Senior Insights on College Decisions


Lola Pitman, Head Opinions Editor

May 1 brought a happy reprieve to Poly’s seniors and seniors around the country; it was the final day that seniors could submit their acceptance deposit to the school where they will pursue their higher education. The journey has been quite a long one, beginning in early junior year for most. On the path to an acceptance letter, the senior class has learned a lot, like how to pick the school that was right for them and where to even begin looking. 

Most of these hardships have come to an end in recent weeks; the beginning of April signaled the end of college decisions and the end of May marked the traditional end of college enrollments. However, until the end of August, students that have been put on the waitlist at a school can potentially still be accepted. This is why some students do not make their final choice until the last few days. 

Poly’s senior class, however, has been committing to schools throughout the school year. Many decisions were reported by the @polyprep2022 Instagram; the account is run by a member of the senior class. When a student decides on their school, they have the option to send in a baby photo to be posted with their acceptance. Adding to the heightened tension and anticipation, seniors are excited to see where they and their peers will end up. 

Along with the end of their college application process comes reflection. Senior Emilie Schilling said, “I didn’t like hearing ‘no,’ but [I] don’t take it too personally, which is what all the deans will say.”

A school isn’t looking only for academics—they also look for students who are suitable for their campus and will thrive in their new environment. Rejection can mean that the school just wasn’t the right fit.

Senior Miranda Meyer said, “Originally I wanted to go to a bigger school, but I also realized that the people at Tulane were more similar to me, that I fit in more there. Even though Wisconsin was a larger sports school, which I originally wanted.”

The pressure to choose the best-fitting school can be intense. 

“I think that in general, there’s a heavy sort of pressure to go to certain schools, name schools, thinking that X school is the perfect place for me. But colleges have become now that if you want to become an economics major, you can do that anywhere. Not just the Harvards of the world. I also think that largely, students from Poly, if accepted to any school, across the spectrum, can do well,” said Dean Douglas Wong, who advises his cohort through the college process. 

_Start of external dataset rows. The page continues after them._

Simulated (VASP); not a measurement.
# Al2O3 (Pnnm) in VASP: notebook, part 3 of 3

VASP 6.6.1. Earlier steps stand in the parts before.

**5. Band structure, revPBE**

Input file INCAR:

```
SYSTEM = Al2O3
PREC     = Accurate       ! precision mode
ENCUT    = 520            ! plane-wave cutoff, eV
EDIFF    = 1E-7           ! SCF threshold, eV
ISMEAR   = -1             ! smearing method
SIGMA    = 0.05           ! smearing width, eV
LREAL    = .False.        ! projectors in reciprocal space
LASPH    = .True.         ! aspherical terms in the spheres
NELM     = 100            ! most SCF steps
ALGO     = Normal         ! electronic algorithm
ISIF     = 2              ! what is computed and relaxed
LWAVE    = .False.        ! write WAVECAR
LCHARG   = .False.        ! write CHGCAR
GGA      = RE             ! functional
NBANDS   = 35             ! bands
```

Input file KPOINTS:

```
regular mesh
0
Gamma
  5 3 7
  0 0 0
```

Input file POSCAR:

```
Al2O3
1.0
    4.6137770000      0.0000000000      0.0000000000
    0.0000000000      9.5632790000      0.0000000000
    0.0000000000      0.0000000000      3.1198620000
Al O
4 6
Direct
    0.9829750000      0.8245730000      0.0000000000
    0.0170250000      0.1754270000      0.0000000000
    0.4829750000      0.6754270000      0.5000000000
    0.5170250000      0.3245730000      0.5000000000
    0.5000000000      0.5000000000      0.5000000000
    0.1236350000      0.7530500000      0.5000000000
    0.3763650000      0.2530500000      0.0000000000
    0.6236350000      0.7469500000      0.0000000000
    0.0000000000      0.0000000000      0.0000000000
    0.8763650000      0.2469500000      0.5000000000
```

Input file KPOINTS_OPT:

Rather than basing a decision on what peers think, the college decision should be based on where students can see themselves thriving. Thanks to Poly, Wong said he has faith that any student should be able to thrive in their new schools. While the whole process can be highly stressful, the seniors have reached the end of the arduous stretch. To celebrate, they used their last few days to host some long-held traditions. One of these traditions included seniors coming to school dressed in merch from their future college. The students often take photos at Poly with friends and commemorate the beginning of the next chapter of their lives.

Wong expressed his excitement for the seniors: “I think that that symbolizes a huge release of stress and anxiety and it is always a nice thing to see kids sort of excited for the next piece.”

Senior Ben Rosenberg echoed this sentiment: “It’s certainly been a journey, a lot of rejections. But it’s been a lot of fun at the end of the day and it’s just taken a lot of time…I’m excited and I’m ready to move on to the next chapter of my life.”